SP: And now what? Not the academic “so what” but the the activist and pedological ‘now what.’
WS: It’s really shifted how I approach human rights work. Michelle Téllez and I did this major qualitative study on sexual violence against migrant women. And like any good human rights researchers we asked about the abuses and trauma that migrants suffered in their journey up to the United States. How was it affecting them? The physical, emotional, psychological sequalae to their abuses. But now we both have come to this place of focusing on positives as well as negatives. And so, we both came through separate journeys to wondering why we didn’t ask: who helped them on the journey? What were their hopes and aspirations? What were they looking forward to? What was the best time they had on their journey?
Like many scholars, by only focusing on the negative, we only focused on one aspect of their experience; clearly an important aspect of their experience but not the only one. We wish we would have done the research differently. And so, it has really changed my research to focus on the positive as we well as the negative.
And for teaching it has made me more aware of the onslaught of negative experiences that we feed students when we are human rights professors. We need to balance that out and show the positive sides of all this as well. Especially as students undergo traumatic experiences of their own, we can set a model of finding positive within tragedy as well.
SP: At the end of the excerpt you sent you do mention agency a bit. When I read what you wrote, and in talking to you now, it seems that the human rights survivors, human rights victims, human rights winners can define themselves – and understanding that their definition, self-definition, may change.
WS: Yes. And what we often do when we talk to human rights victims or survivors is that we define them by a specific experience at a specific time and we expect them to understand that experience in the same way over time. We tend to cut off the potential for them to grow and become someone who is not defined by their experiences of tragedy. We are dwelling on the abuses. And yet humans not only experience new things but their perspectives on old experiences also change over time.

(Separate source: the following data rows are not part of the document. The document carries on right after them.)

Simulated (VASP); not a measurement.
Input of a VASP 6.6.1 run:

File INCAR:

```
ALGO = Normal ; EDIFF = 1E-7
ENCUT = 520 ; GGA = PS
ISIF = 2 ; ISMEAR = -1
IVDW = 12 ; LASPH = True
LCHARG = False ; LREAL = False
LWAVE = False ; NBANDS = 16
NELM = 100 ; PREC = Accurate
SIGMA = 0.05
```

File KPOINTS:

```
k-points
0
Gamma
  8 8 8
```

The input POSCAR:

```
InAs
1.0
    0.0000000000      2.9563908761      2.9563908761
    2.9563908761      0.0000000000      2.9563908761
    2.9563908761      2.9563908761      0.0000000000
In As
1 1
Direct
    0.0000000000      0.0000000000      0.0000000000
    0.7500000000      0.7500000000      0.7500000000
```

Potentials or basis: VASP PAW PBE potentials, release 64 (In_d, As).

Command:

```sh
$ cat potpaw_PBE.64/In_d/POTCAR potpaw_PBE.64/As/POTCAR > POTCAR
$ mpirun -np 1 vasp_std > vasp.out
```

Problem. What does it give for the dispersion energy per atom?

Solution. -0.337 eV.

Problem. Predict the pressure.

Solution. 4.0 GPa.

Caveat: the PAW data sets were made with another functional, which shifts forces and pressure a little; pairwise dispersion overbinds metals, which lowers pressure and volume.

William Paul Simmons is Professor of Gender & Women’s Studies and Director of the online graduate programs in Human Rights Practice at the University of Arizona. His research is highly interdisciplinary; using theoretical, legal, and empirical approaches to advance human rights for marginalized populations around the globe. His books include Human Rights Law and the Marginalized Other (Cambridge UP, 2011), An-archy and Justice: An Introduction to Emmanuel Levinas’ Political Thought (Lexington, 2003), and the forthcoming Joyful Human Rights (University of Pennsylvania Press). With Carol Mueller he edited Binational Human Rights: The U.S.-Mexico Experience published by the University of Pennsylvania Press (2014). He has served as a consultant on human rights issues in The Gambia, Niger, Nigeria, China, Mexico, and the United States.